I saw things in Cairo that I thought were only true in the movies. This whirlwind trip has been a real eye opener for me, an enormous culture shock and I have come to realize my own naivety surrounding mega cities in developing countries. To give you an idea of the conditions:
- the city is home to 18 million people
- the sixteenth most populous city in the world
- a diameter of 15 km
There are two extremes here: rich and everyone else. Most people live in homes that are in poor condition at best and generally absolute wrecks. Half a million squatters are living in cemetery tombs in central Cairo.
The cost of living is quite low which allows the population to scrape by on little-to-no monthly income. I am by no means a policy expert and I cannot say that I know the history or understand the problems that the Egyptian government and people have faced, but to me it is evident thatthe subsidization of gasoline and diesel fuel is an absolute disaster.
Cairo is a therefore a perfect case study for people looking for reasons why the subsidization of fossil energy is a bad idea.
Market manipulation in the form of taxes and subsidies by governments are tools that are used to persuade the market in a direction that the government sees as beneficial to society. These tools can be used effectively, as we have seen in Denmark to encourage local growth of community renewable power.
In Egypt, the current price for a liter of gasoline is about 0.15 CAD$. The subsidy was initiated under the pretext of protecting domestic jobs, stimulating the economy and protecting the poor from high prices.
At first glance, I suspect that many North Americans would wish that our government “came to the rescue” and subsidized our fuel prices. Think about how cheap a trip to the mountains in your SUV would be if fuel only cost 15 cents a liter!
However, the fuel subsidies are by no means a free-ride for the Egyptians. The money used to subsidize the real cost of fuel has to come from somewhere. In the case of Egypt, subsidies have displaced funds for basic needs such as education, health care and the environment. In the case of the environment, the subsidization creates a triple negative hit: reduced government spending to protect the environment, increased pollution from the excessive use of fossil fuels, and reduced economic incentive to use renewable and clean energies.
Over 2 million vehicles congest Cairo’s roads, many of them being old carbureted gas engines, old diesels, two-stroke motor bikes and rickshaws. The air pollution in the city is unbelievable. The black smoke from the vehicle exhausts blanket the city like nothing you can imagine. It fills the streets and sticks to the building making everything grey. It is so dense that when you are in the heart of the city on a windless day you can not see the sun in the sky. There is nowhere you can go to take a fresh breath of air. The lung problems that these people are going to have in 20 years are hard to fathom.

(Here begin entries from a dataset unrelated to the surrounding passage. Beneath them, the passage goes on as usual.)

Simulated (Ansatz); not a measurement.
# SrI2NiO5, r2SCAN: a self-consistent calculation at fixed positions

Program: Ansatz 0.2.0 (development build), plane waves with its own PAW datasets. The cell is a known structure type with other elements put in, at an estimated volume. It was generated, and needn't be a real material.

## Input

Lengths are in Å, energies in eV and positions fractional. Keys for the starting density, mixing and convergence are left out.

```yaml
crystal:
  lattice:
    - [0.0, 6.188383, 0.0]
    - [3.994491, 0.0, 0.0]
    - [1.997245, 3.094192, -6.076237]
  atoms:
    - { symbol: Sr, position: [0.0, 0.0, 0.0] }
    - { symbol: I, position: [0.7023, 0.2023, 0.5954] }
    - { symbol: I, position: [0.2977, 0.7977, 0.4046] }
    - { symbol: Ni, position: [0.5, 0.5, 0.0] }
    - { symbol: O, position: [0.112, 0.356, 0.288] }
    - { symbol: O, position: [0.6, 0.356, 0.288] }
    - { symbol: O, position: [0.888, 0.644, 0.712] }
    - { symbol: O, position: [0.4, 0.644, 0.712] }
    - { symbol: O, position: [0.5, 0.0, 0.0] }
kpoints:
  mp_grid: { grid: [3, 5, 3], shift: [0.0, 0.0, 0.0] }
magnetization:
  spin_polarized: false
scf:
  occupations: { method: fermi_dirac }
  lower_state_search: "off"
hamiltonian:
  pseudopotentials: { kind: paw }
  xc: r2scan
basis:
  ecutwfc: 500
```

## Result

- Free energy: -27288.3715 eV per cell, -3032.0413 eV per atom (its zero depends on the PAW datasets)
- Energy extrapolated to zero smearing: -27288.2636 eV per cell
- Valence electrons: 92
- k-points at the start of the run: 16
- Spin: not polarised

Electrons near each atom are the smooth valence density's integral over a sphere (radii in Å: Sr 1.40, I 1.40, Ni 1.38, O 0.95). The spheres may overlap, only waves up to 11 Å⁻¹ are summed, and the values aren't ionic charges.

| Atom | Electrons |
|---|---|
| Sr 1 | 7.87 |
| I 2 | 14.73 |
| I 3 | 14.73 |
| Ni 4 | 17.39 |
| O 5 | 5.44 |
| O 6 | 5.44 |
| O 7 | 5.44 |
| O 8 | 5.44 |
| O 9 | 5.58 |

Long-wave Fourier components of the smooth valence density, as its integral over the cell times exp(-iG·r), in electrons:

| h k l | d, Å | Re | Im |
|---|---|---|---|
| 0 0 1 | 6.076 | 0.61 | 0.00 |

As for economics and profit stimulation, it seems to have only brought wealth to a small percentage of already wealthy people who were able to capitalize on the system. Currently Cairo has a 20% unemployment rate.
Furthermore, the country is living in delusional cheap fuel bonanza while the commodity price of oil is steadily climbing towards 100 $/barrel. The government is being squeezed and has admitted that the fuel subsidy will have to end soon. However, society has become addicted to this cheap oil and feels that it cannot survive without it!
According the locals I was staying with, riot police have been set up all over the city in anticipation of riots and public unrest when the subsidies are stopped. My Egyptian friend claims that the removal of fuel subsidizes will also cause overnight inflation on the entire economy. Food prices, taxi cabs (the artery of Cairo’s transit) and generally everything that touches any kind of transport or manufacturing in the country will be forced to ramp up prices to account for the major adjustment.
The real question becomes: how will the people making 300 $/mo or less adjust and more importantly how will the people who are unemployed make ends meet? Unfortunately only time will tell and hopefully the Egyptian Government has a plan to slowly ease the people into a substantially more expensive life.
As for North America: we too are addicted to private transport. While we have much stricter emission standards we too are going to be faced with difficult transport decisions in the all too near future. Governments need to invest more heavily in our public transportation system and people need to start using it- not only for cost considerations but also for the environment. The policy that drives the decisions in our cities and countries needs to not be only concerned about which overpass is causing major congestion but how to improve public transport and make cities more walk-able, bike-able and livable. We need to start making decisions and investments thinking about the 10-15 year plan and not concern ourselves with political platforms only aimed at wining the next election (i.e. 2% GST cuts).
In the end I can say that I enjoyed my trip. I met a great number of very humble and gracious people and can say that while the lungs of the Egyptians may not be too healthy their hearts more than make up for it. I sincerely hope that their government has a few plans on how to deal with the impending fuel crisis that this country is going to face very soon. I am glad that the companies that were represented in the course we taught are at least looking to start a wind industry. This is an enormous step in the right direction.
Even though we can selfishly think of all the good reasons for subsidized fuel, it is quite clear that one way or another we all end up paying the full price (and maybe even more) in the end. We can only avoid the true and external costs of fossil fuels for so long. Even in North America we will have to pay the piper sooner or later. If we choose sooner, we can choose our destiny, if we choose later we will likely end up in the same boat as our Egyptian brothers.